Many employees presume that the protections from discrimination by employers are far broader than what actually exists. Employees are protected from discrimination in the workplace based on certain traits like race, sex, national origin, color and religion. Outside these secured classes protection offered to those who face unequal treatment at their place of work are more limited or maybe non-existent. While there is currently no protection based on sexual preference, whether lesbian, gay, bisexual or transgender (LGBT), there are signs that the Missouri legislature may finally be prepared to address this lack of workplace protections for those in the LGBT community.
While LGBT individuals who are public employees are protected from workplace discrimination based on sexual orientation, employees in the private sector have no comparable protection from discrimination in the workplace. Although many private employers voluntarily adopt policies that discourage this type of discrimination, this is far more limited than the protections afforded to those who are wrongfully terminated or treated differently because of their gender or race.

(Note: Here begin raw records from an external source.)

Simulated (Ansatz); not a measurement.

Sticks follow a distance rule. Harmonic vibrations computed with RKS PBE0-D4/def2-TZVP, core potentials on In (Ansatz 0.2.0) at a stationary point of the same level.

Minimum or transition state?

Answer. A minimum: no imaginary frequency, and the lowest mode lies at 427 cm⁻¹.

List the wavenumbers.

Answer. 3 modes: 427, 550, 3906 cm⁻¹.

The Missouri Senate has indicated that this may soon change by passing a bill that would extend protections from workplace discrimination to the LGBT community by private employers. While it may be tempting to presume that the lack of LGBT protections does not directly impact those outside the LGBT community, this would not be a valid assumption. A private company is not prohibited from discrimination in hiring, compensation or other workplace benefits based on an assumption about an employee’s sexual preference regardless of whether the assumption is accurate. This means that if a private employer terminates an employee because of the employee’s presumed sexual orientation the employee’s only alternative is to start sending out resumes and completing job applications.
Although the Missouri Senate has considered such legislation annually over the last seven years, this represents the first time that this proposed legislation has made it to the Missouri House. There is more optimism than in the past that the House may pass the legislation and the governor sign the bill into law. The Senate Minority Leader who sponsored the bill believes that the governor will sign the bill if it passes in the House.